The art of peace in the Arab-Israeli conflict
It is time for Arabs to come out of their trenches and explore the no-man’s-land of the Arab-Israeli conflict.
In The Art of War, Sun Tzu observes that “if you know your enemies and know yourself, you will win a hundred times in a hundred battles.” In the as-yet unwritten Art of Peace, knowing your enemy can have other advantages: it can give you the necessary insights and empathy to reach out the hand of peace and hold it there.
Personally, my recent trip to Israel and Palestine has done more than all my historical and political research to humanise the conflict in my mind.

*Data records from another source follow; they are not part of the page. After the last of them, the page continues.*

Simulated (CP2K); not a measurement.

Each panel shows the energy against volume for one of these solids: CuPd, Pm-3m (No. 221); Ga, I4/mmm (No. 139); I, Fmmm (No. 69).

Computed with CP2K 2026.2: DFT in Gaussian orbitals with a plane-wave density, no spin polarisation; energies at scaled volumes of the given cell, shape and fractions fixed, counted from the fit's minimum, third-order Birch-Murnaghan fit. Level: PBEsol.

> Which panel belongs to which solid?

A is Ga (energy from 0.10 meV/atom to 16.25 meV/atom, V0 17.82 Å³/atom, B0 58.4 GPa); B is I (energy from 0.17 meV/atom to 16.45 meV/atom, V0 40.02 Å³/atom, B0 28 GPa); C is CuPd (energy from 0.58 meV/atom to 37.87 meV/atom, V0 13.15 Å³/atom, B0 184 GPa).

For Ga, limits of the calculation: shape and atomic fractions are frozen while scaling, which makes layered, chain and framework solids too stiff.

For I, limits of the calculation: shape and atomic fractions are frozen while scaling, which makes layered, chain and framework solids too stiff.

We Arabs should not just examine the harsh manifestations of Zionism, but dig into its roots and motivations. Along the way, we should debunk some myths and oversimplifications, such as the notion that Zionism is exclusively a form of imperialism; that Israeli, Jewish and Zionist are synonymous; that the creation of Israel was somehow, in hindsight, inevitable; or that there was some sort of collective Jewish conspiracy to fulfil the Zionist dream.
The vague desire for a land to call their own has been part of the Jewish consciousness for centuries, as epitomised by the wish Jews express during the annual Pesach (Passover) holiday to come together “next year in Jerusalem”. But few actually took this seriously until fairly recently.
At times of persecution, some well-connected Jews attempted to transform this sentimental desire into concrete plans.
Political Zionism as we know it is usually traced back to Theodor Herzl (1860-1904), a well-to-do Austro-Hungarian journalist and moderately successful playwright who converted to Zionism in 1895.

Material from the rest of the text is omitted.